Look beyond their behaviour
In my experience, the behaviour a young person displays doesn't always tell us the whole picture about what’s going on. Imagine a 12 year old smoker. If we just look at the behaviour, the risk, on the face of it, is addiction and damage to their health. But if we look beyond the behaviour, the risk expands; where is a 12 year old obtaining cigarettes? Their family? Older peers in their community?
"We need to provide the right support for the right child at the right time."
We can’t just offer an information-based intervention on the risks of smoking or smoking cessation, and expect a positive outcome, looking beyond the behaviour is a must. Maybe the young person also needs sessions related to decision-making, risk-taking, power imbalances in peer relationships and consent for instance.
Don’t just focus on information
Let’s continue with using smoking as an example. Chances are, most young people in school already know the risks and effects of smoking. In my experience, by age 12 most young people have a pretty well-developed understanding of the risks and effects related to a broad range of behaviours. They certainly know the risks posed by smoking – so why do they start? If you know that smoking is terrible for your health, is likely to kill you and leads to addiction, yet you start to smoke, it’s probable that something other than knowledge is driving your behaviour.

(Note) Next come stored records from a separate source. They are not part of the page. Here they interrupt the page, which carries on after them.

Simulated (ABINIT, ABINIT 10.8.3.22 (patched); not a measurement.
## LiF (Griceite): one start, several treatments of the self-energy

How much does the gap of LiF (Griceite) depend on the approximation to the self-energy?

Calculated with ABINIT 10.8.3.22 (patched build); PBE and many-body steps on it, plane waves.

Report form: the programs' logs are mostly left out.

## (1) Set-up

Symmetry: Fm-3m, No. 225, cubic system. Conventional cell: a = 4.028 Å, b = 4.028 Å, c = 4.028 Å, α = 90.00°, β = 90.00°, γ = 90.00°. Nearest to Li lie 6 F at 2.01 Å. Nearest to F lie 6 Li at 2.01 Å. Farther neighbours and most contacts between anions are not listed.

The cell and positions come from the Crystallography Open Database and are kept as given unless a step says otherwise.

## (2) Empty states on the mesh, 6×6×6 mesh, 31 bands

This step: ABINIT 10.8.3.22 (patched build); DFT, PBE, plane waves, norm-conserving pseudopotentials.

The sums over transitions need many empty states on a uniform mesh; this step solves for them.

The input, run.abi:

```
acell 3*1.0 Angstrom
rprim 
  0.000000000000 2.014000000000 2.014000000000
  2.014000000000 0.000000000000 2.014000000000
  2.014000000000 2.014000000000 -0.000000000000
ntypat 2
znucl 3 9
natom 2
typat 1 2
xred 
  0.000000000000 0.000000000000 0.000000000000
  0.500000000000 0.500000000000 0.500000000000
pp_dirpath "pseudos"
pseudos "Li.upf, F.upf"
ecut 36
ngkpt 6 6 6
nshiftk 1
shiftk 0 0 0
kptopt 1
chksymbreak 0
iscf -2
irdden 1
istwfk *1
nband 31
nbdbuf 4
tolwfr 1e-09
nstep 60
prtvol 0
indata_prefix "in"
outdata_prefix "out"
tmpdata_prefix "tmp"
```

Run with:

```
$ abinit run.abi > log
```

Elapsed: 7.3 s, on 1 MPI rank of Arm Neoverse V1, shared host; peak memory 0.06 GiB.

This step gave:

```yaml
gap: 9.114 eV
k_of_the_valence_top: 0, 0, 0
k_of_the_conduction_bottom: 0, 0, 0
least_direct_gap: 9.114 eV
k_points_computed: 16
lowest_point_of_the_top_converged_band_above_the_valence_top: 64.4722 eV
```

Focus on the drivers behind behaviour
The reasons why young people engage in behaviours which affect their health and wellbeing are complex. We survey thousands of young people each year and they tell us that the main reason they engage in risk-taking behaviours has very little to do with not having enough information on risks and consequences. Interestingly, they recognise that peers are probably the biggest driver of risk taking behaviour. That makes perfect sense - just ask yourself:
Do young people smoke, drink or take drugs for the first time on their own?
"Take-away’ skills can help young people boost their confidence and self-efficacy."
However, we are not talking about the classic view of ‘peer pressure’, where young people are ‘forced’ into smoking, drinking or taking drugs, Indeed, the reality is much more subtle. Our peers influence us all, positively and negatively and it is this influence which young people recognise as having such a strong impact on behaviour.
I am sure that we’ve all said ‘oh go one, one more drink’ at the pub with friends, when we’ve really just wanted to go home. Our priority at that moment was prolonging the evening, not the consequences of that decision. It's the same for young people. If your priority is hanging out with older peers in your community who all smoke and they offer you a cigarette, would your knowledge of the risks stop you from doing it?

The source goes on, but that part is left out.